Detecting and Displaying Merge Conflicts
The last theory post on merge algorithms before a working prototype
As I’ve mentioned previously if you want eventually consistent version control, meaning whatever order you merge things together has no impact on the final result, you not only need to have a very history aware merging algorithm, you also need canonical ordering of the lines. This cleanly dodges around the biggest issue in version control, which is what should you do when one person merges AXB and AYB as AXYB and another person merges them together as AYXB and then you try to merge both of those together. None of the available options are good, so you have to keep it from ever happening in the first place. Both people need to be shown AXYB as the order of lines in the merge conflict (or the other order as long as it’s consistent) and that way if either of them decided to change it to AYXB then that was a proactive change made afterwards and is not only a winner of the later meta-merge conflict, there isn’t even a conflict at all, it merges cleanly.
This flies in the face of how UX normally works on merge conflicts, which orders the conflicting regions by whether they’re ‘local’ or ‘remote’. How to do order better is an involved subject which I’ve covered thoroughly in older posts and won’t rehash here, but conflict UX I want to talk about more. Since the order of lines and whether they should be included if everything is smashed together blindly is assumed to be handled, that creates a question of how to detect and present conflicts. What’s going to be needed is a way of marking particular lines as conflicts and figuring out what should be marked. There should be some format of special lines similar to the conflict markers people are already familiar with as a way of presenting them to users in files. That format should include a way of saying which of the two sides individual lines came from.

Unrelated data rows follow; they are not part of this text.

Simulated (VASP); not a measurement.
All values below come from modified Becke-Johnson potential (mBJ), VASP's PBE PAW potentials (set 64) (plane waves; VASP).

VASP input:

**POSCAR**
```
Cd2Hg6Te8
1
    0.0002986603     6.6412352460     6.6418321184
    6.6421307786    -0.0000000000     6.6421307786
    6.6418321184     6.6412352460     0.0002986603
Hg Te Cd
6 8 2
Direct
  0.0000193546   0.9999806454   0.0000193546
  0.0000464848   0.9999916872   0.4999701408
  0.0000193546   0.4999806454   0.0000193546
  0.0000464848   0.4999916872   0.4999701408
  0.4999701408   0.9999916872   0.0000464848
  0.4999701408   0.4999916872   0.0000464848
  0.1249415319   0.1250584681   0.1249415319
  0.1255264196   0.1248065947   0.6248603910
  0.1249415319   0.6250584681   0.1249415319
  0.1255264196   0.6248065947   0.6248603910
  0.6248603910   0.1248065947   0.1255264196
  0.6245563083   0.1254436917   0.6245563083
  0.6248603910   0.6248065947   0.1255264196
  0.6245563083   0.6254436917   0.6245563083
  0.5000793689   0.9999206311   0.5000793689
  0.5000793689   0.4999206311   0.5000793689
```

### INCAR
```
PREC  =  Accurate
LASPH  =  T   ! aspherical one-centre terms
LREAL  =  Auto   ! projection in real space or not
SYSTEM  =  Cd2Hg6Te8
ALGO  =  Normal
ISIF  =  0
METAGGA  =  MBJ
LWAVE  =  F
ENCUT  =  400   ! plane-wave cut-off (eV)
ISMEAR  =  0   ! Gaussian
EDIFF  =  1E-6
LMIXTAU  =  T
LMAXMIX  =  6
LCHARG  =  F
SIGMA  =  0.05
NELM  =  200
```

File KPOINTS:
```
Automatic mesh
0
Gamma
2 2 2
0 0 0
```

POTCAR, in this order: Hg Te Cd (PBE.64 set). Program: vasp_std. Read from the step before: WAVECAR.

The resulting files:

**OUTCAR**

The general idea is to determine ‘which side each line came from’ and if two lines whose ancestry are different are ‘too close together’ then they’re both marked as being in conflict. If successive lines have the same ancestry then if one of them is in conflict it taints the others. The simplest approach is that a single line of code which is present on both sides ends regions of conflict. Arguably it should be more than one line to declare peace, or that empty or whitespace only lines shouldn’t count towards it. I’m going to assume the simplest approach for a proof of concept.
An important case is when Alice adds a line to a function and Bob deletes the entire function. Obviously that should somehow be presented as a conflict but deleted lines are crucial to it. For that reason there needs to be some way of showing deleted lines in the conflict, definitely with proper annotations around them and possibly with the individual deleted lines commented out.
To detect conflicts each line is marked as ‘peaceful’, ‘skip’, ‘Alice won’, ‘Bob won’ or ‘both won‘. Once all lines are marked then the ones which are marked skip are, well, skipped. Other lines which border lines with a different marking which is not peaceful are marked as in conflict. Finally tainting is spread to neighboring lines which have the same state. Deleted lines are only presented to the user if they’re in conflict.
What to do in each case is best presented as a laundry list, so here goes. Each case is final-Alice-Bob.
missing missing missing: skip
missing missing present: Alice
missing present missing: Bob
missing present present: both (this is an unusual case but it can happen)
present missing missing: both (similar to the previous case)
present missing present: Bob
present present missing: Alice
present present present: peaceful
That seems to handle all the edge cases properly and covers the last of the theoretical details I needed to work out.
When a user resolves a conflict and does a commit it should first throw an error if conflict markers weren’t removed, then should assume the user edited the clean merge they would have seen if each line were presented verbatim without checking for conflicts. When doing a diff between the complete weave and the user’s final file version it should probably more heavily weight lines which were present than lines which were deleted but I’m not sure what the best way of doing that is and will probably make a prototype which doesn’t have any such heuristic.